I found out today that I was nominated by What’s in the Box to be a recipient of the Liebster Award.  I was absolutely thrilled and feel so special that my little blog with only a dozen followers (so far) would be picked.

What’s in the Box – thank you for thinking of me, thank you for making me laugh, thank you for your “likes” and thank you for reminding me that we are not alone in our search for love.

The rules of the Liebster Award are as follows:

  • Thank the person who nominated you
  • Answer the eleven questions they asked you
  • Nominate eleven other people (who have 200 or less followers)
  • Ask them eleven questions in return

Here are the questions What’s in the Box asked me:

1.     What is the most embarrassing thing that has happened to you in bed with a lover?

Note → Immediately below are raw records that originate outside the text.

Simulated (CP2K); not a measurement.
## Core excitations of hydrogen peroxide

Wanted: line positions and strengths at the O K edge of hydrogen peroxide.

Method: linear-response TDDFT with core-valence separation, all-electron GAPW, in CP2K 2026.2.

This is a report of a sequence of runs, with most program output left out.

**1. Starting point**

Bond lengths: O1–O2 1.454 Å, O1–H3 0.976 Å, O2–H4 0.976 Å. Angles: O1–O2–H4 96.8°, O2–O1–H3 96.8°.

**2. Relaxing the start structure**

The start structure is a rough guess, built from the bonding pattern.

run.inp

When I first starting having sex I was about 50 lbs. over weight and my idea of exercise was walking to and from the subway every day to get to and from work.  I was inexperienced….and fat…..and I was having a really hard time getting into the swing of things.  One night I climbed on top trying to impress but after a few short minutes it was quite obvious that I was no porn star.  I started sweating….I was out of breath (not in the good way)….I was dizzy.  I finally had to stop or else I was going to throw up from exhaustion.  As I climbed off he said to me…..“You gotta get your ass to the gym, kid.”

 2.     Would you rather date a homeless person with a heart of gold or a rich oil tycoon with a bad temper who kills all your house plants and hates your cat? Why?

OK…here comes the materialistic WinterInNYC.  I need to be able to plug-in my hair straightener…I don’t go tenting (some of you may call this camping)…and I really don’t do well without air conditioning.  A heart of gold is awesome but I’d rather take the tycoon’s money, sleep with the gardener and hide out in my walk-in closet with my cat, a dirty martini and my manolo blahniks.  He can kill the plants….if he didn’t I surely would.

3.     What did you dream last Sunday night?

I recently started watching The West Wing on Netflix.  I’m hooked!  Last Sunday I dreamt that I was riding in a car with Martin Sheen.  He wasn’t the president in my dream but he was a married man.  He was flirting with me and I was digging it and when I woke up I realized that I have a huge crush on him.   I think it was the episode where he’s in New Hampshire on his ranch wearing jeans and a T-shirt smoking a cigarette that did it for me.  It’s so typical of me that I would dream about Martin Sheen and not Rob Lowe…I seem to have a thing for unavailable older men.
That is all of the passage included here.